When the first designs for the development of the South Stand at Twickenham were drawn up there was always going to be some sort of sculpture at the front. A South Stand Development Project (SSDP) Steering Group was established to oversee all aspects of the Development taking all the decisions about design and quality and price. Over the past six years they have met monthly and produced minutes that have been available to Council Members although few, if any, took up the offer.
So when we were told four days before a Council meeting that the cost of the sculpture would be £425k many of us were quite taken aback. The RFU has recently announced a pay and recruitment freeze and budgets are being cut. Questions were asked:
• Why is it costing so much?
• Why didn’t Council Members know about it?
• Can’t the money be used to help with other budgets?
• Should we delay the project in a climate where Rugby clubs are struggling?
I was one of those asking the questions and wondering what the press would make of the decision if we went ahead with the sculpture. Would we be seen to have changed little from the Will Carling days of Old Farts? We were prepared to ask awkward questions of Francis Baron at the Council meeting!
As the date of the meeting loomed more information was made available to us:
• The sculpture proposed is one depicting a line-out, with five figures at 1.75 times life-size cast in bronze with Rugby’s five core values marked out in five granite blocks around it. The sculpture of five forwards will complement those of four backs on the ‘Lion Gate’ in front of the West Stand erected in 2003. The cost of these at the time was about £200k, about £350k at today’s prices. The same sculptor has been engaged.
• Council Members were always able to find out details about the sculpture, but this was one of over 100 projects being dealt with by the SSDP Steering Group, very few of them costing less than £500K. The Steering Group, which has five Council Members on it, was set up to deal with the day to day management of the project without having to refer to the Management Board or Council.
• Should other ongoing projects also be questioned, such as replacement of the broadcasting facilities and rewiring with fibreoptic cable (£500k), installation of smoke extractors in stairwells (£450k), or landscaping the West Car Park and a new pedestrian bridge (£150k)?

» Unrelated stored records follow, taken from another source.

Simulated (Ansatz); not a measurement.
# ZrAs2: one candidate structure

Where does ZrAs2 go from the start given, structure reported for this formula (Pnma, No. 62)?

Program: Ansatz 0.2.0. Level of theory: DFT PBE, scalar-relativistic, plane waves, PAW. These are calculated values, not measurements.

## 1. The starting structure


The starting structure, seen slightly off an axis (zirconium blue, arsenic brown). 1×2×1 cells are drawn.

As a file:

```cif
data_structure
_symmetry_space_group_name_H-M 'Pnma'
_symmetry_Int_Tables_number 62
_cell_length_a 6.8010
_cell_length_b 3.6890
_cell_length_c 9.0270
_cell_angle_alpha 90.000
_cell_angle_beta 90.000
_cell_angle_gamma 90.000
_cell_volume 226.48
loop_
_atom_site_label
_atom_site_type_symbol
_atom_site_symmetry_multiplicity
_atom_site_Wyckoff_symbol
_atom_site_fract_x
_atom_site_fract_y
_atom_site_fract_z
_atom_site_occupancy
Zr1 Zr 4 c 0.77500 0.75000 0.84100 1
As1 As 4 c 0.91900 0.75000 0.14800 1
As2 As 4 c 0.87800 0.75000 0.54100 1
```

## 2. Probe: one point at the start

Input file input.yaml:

• The £70m cost of the SSDP was ring-fenced so it would not interfere with normal running costs of the RFU. Money saved from the project being cancelled would not see increased revenues for the RFU nor prevent any pay freeze.
• Delaying the project would mean greater costs in the long run, with a life-size clay model already created needing storage and security at a cost of over £50k for a year.
• When granting planning permission for the SSDP Richmond Borough Council waived (after negotiation) its usual requirement for between 1% and 2% of the cost to be spent on ‘art projects’. This could have meant spending between £700k and £1.4m. However there is an expectation from the Borough Council that there will be some sort of sculpture. This is potentially a sensitive issue as the RFU has a planning application for housing in the North Car Park which could generate profits running into several millions of pounds, and has an application for five concerts at the stadium in 2010 which also will also generate healthy revenue.
The night before the Council meeting I was staying at the new Marriott Hotel as I had meetings at Twickenham the day before. I read through the papers and went to sleep thinking about the SSDP as a whole and about 8 o’clock next morning I thought I would go for a walk around the stadium. I went down to the impressive lobby remembering that the RFU derives an income from every night stayed by guests at the hotel. I turned right and went past the conference centre which is regularly booked for corporate events and past the Live Room, providing a venue for local theatre and civic groups and recently used for a car launch. I carried on past the new Rugby Store on the corner of the development before walking past the West Car Park with proper hardstanding instead of the grass of the past. I looked up at the Lion Gate with its iconic bronze statues of players running, passing, catching and kicking before continuing along the Walk of Legends with the thousands of plaques donated by England Rugby Fans. I went around the North Stand to the East Stand where I looked across the road at the current RFU offices which, when the staff move into the new South Stand offices, will no longer incur lease costs to the organisation. Then as I went round the corner of the South Stand I looked in to the brand new Virgin Active Fitness club which had 1100 memberships confirmed before it had even opened, also providing regular revenue for the RFU.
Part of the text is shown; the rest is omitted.